|Product Performed to Expectations:||10|
|Specifications were sufficient to design with:||10|
|Demo Software was of good quality:||10|
|Product was easy to use:||10|
|Support materials were available:||10|
|The price to performance ratio was good:||10|
|TotalScore:||60 / 60|
I would like to start by thanking Raspberry Pi and Element 14 for allowing me the privilege of participation in the testing and review of this product . I hope that you will find this report helpful and thank you for your time reading it. Okay let's get started. It is with great honor I present to you, the The Raspberry Pi Compute Module 3 Development Kit.
Raspberry Pi and The Compute Module
The Raspberry Pi is a series of small single-board computers developed in the United Kingdom by the Raspberry Pi Foundation to promote the teaching of basic computer science in schools and in developing countries. According to the Raspberry Pi Foundation, over 5 million Raspberry Pis have been sold before February 2015, making it the best-selling British computer. By November 2016 they had sold 11 million units.
The organisation behind the Raspberry Pi now consists of two arms. Originally developed under the auspices of the Raspberry Pi Foundation, the success of the Pi Model B prompted the Foundation to set up Raspberry Pi Trading, with Dr Eben Upton as CEO, to develop the third model, the B+. Raspberry Pi Trading is responsible for developing the technology while the Foundation is an educational charity that exists to get that message out to schools. Raspberry Pi Trading reinvests about a third of its profit in R&D, and the rest goes to the foundation.

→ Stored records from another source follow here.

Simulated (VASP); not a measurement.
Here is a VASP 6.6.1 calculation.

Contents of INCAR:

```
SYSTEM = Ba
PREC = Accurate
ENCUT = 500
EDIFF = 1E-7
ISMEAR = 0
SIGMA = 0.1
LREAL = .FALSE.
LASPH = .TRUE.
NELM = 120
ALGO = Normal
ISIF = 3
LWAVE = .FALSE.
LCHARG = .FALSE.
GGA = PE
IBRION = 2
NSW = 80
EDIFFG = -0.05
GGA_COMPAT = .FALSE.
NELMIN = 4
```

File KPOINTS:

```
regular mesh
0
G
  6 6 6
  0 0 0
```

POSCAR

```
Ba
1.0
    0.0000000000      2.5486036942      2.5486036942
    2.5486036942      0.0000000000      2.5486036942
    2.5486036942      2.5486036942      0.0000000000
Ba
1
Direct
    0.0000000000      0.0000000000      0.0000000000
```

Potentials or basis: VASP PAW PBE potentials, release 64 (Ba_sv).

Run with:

The Foundation provides Raspbian, a Debian-based Linux distribution for download, as well as third-party Ubuntu, Windows 10 IOT Core, RISC OS, and specialised media center distributions. It promotes Python and Scratch as the main programming language, with support for many other languages. The default firmware is closed source, while an unofficial open source is available.
The Raspberry Pi 3, with a quad-core Cortex-A53 processor, is described as 10 times the performance of a Raspberry Pi 1. This was suggested to be highly dependent upon task threading and instruction set use. Benchmarks showed the Raspberry Pi 3 to be approximately 80% faster than the Raspberry Pi 2 in parallelized tasks.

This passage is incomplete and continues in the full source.